Trust

Have you ever opened a clam shell and found a pearl inside?  I haven’t, but I imagine it is quite the experience as you open this rather ugly-looking shell in hopes that something beautiful and valuable is nestled inside.

Did you know that pearls are formed as “a defense mechanism against a potentially threatening irritant such as a parasite inside the shell, or an attack from outside.” (thank you, Wikipedia)  Isn’t that what faith in God’s truth is:  a defense mechanism against a potentially threatening irritant or attack (Satan)?  Faith is called the “shield” because it blocks and defends against the blows the enemy dishes that are meant to take us out (Ephesians 6).

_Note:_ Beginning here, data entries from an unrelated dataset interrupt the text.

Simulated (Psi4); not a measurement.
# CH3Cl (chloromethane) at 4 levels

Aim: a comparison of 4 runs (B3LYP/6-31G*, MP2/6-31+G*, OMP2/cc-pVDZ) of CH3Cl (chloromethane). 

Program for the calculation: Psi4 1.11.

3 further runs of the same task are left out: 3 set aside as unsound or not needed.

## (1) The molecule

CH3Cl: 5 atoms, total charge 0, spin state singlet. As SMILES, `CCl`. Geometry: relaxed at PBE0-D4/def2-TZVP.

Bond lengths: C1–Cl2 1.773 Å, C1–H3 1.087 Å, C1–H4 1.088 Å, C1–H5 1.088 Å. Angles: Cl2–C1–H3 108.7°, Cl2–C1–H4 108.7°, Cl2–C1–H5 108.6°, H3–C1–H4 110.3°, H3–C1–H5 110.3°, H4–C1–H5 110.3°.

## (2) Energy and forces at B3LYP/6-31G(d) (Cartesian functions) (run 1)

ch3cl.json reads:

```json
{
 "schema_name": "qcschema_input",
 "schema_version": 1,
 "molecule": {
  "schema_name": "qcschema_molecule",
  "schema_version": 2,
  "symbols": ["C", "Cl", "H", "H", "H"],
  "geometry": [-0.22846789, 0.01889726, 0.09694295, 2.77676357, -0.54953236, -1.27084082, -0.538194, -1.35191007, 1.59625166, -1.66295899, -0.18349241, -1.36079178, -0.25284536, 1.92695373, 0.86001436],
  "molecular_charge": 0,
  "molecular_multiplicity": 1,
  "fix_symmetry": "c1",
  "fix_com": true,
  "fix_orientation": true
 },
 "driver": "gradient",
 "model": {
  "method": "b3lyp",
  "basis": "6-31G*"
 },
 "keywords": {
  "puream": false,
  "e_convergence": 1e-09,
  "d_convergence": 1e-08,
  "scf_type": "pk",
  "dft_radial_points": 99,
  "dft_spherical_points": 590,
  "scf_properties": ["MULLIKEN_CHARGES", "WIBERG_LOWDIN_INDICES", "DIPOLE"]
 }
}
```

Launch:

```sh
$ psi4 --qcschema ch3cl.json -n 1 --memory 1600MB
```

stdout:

Well-meaning christians sometimes take the time to offer their shields when ours are looking a little tattered and dented.  I am afraid, though, that so much of the things we christians say to each other (christianese) are like clam shells.  The beauty and the prizes are being handed out left and right, but unless you are willing to pry the thing open to find the hidden gem, what you have been given is useless and even kinda ugly.

I metaphorically opened a clam shell this week and found a treasure far more valuable than any pearl.  I had a clam shell handed to me this week that really set me free regarding how to handle unmet desires.  Initially, the truth that was shared was a little irritating and felt like the “christian thing” to say until God opened my eyes to see the pearl hidden inside.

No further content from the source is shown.